On Her Majesty’s silver service

Food and entertaining feature strongly in diplomatic memoirs. Brigid Keenan, an envoy’s wife for 30 years, shares her experiences as she introduces excerpts from the writings of ambassadors

The World Today Published 7 December 2012 Updated 5 October 2020 4 minute READ

Brigid Keenan

Author, Diplomatic Baggage: The Adventures of a Trailing Spouse

Every diplomat returns to Britain with anecdotes about their foreign postings – often to do with food and entertaining because this is where the clash of civilizations is most visible: each of us trying, against the odds, to recreate an English dining room in some corner of a foreign land, with all the misunderstandings and subsequent hilarity that goes with that – for instance cherries instead of sherry in the beef consommé in Delhi.
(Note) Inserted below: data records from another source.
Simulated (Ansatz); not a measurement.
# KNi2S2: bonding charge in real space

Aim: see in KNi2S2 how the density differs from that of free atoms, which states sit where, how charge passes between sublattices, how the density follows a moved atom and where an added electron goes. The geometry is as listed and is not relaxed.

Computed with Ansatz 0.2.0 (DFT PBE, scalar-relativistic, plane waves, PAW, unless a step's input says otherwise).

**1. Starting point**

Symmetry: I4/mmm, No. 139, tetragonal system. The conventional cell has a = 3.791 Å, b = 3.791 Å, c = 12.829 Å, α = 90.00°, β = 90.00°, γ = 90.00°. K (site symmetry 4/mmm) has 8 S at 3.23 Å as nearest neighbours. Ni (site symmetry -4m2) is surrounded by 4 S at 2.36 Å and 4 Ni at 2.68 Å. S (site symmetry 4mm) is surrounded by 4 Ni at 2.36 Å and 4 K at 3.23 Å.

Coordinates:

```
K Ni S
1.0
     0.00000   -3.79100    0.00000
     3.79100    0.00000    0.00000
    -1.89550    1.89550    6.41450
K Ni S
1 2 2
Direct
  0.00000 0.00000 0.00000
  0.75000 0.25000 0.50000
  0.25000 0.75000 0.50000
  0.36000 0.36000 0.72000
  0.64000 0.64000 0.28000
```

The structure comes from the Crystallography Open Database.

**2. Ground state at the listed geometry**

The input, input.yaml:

I was brought up to believe that it was my duty to keep the conversation flowing at parties, and especially to fill up those embarrassing silences that can descend on a table. My husband says this means that no one else can ever get a word in edgewise, but in the Diplomatic Service where, often, people have no common language and little English, it can be useful training. It can also go wrong.

Once, at a diplomatic dinner, I was at a table with a group of Eastern Europeans who spoke very little English, and for some reason that escapes me – possibly desperation, but I think it made sense at the time – tried to fill up a really long and awkward silence by talking about the Pied Piper of Hamelin. Unfortunately my fellow guests got hold of the wrong end of the stick, believing that I was discussing something that had just happened – that all these children had been abducted by some frightful paedophile in Germany in the past few days. They were horrified: ‘No!’ they cried, ‘Eees terrible …’, ‘Cannot believe….’ ‘What police they do?’ It took me ages to make them understand that I’d just been telling the old Pied Piper story that everyone knows. They must have gone away totally baffled.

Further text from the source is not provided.